Hagel participated in a town hall meeting with members of U.S. European Command based at Stuttgart, Germany, during the first stop of a trip that's focused on protecting U.S. interests, with a special emphasis on the Asia-Pacific region.
"I'm here today, and then I'll leave tomorrow to go to India and spend a couple of days there," he said. "And then on to Australia, where I'll meet with [Secretary of State John F. Kerry] for what's referred to as a 'two-plus-two' meeting." In those meetings, which occur regularly with various nations, the U.S. secretary of state and secretary of defense meet with their counterparts from another nation, Hagel explained.

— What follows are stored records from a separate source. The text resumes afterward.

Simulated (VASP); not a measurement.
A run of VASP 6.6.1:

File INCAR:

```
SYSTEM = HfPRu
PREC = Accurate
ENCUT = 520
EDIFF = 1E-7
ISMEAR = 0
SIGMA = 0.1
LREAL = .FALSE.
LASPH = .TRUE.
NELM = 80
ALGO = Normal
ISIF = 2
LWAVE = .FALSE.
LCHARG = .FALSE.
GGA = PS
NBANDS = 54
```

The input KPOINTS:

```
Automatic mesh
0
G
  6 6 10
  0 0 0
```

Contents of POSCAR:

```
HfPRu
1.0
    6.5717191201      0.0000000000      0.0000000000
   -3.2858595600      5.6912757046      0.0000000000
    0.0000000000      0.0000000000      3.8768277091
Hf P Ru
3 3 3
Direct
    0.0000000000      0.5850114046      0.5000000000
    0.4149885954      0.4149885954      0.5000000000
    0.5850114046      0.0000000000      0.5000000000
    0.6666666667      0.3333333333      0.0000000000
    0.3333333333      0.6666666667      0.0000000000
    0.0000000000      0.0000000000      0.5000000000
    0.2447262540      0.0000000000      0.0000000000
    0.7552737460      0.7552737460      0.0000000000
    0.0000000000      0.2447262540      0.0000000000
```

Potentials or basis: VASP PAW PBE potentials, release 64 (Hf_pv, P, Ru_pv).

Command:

The secretary told his Eucom audience that what they're doing, what they represent, and the challenges they face are connected to the Asia-Pacific region and every part of the world.
"We're living at one of these not just unprecedented and historic times, but interconnected, complicated times that require all of us to view what we're doing in a larger framework of responsibilities," he said. "It's a bigger scope than any of us have ever had to work in before, that presents new challenges."
Today's world also presents new complications, he added, as well as a tremendous number of new possibilities never before seen.
In times like this, as in times before, the secretary said, the quality of the Defense Department's people and leadership are important.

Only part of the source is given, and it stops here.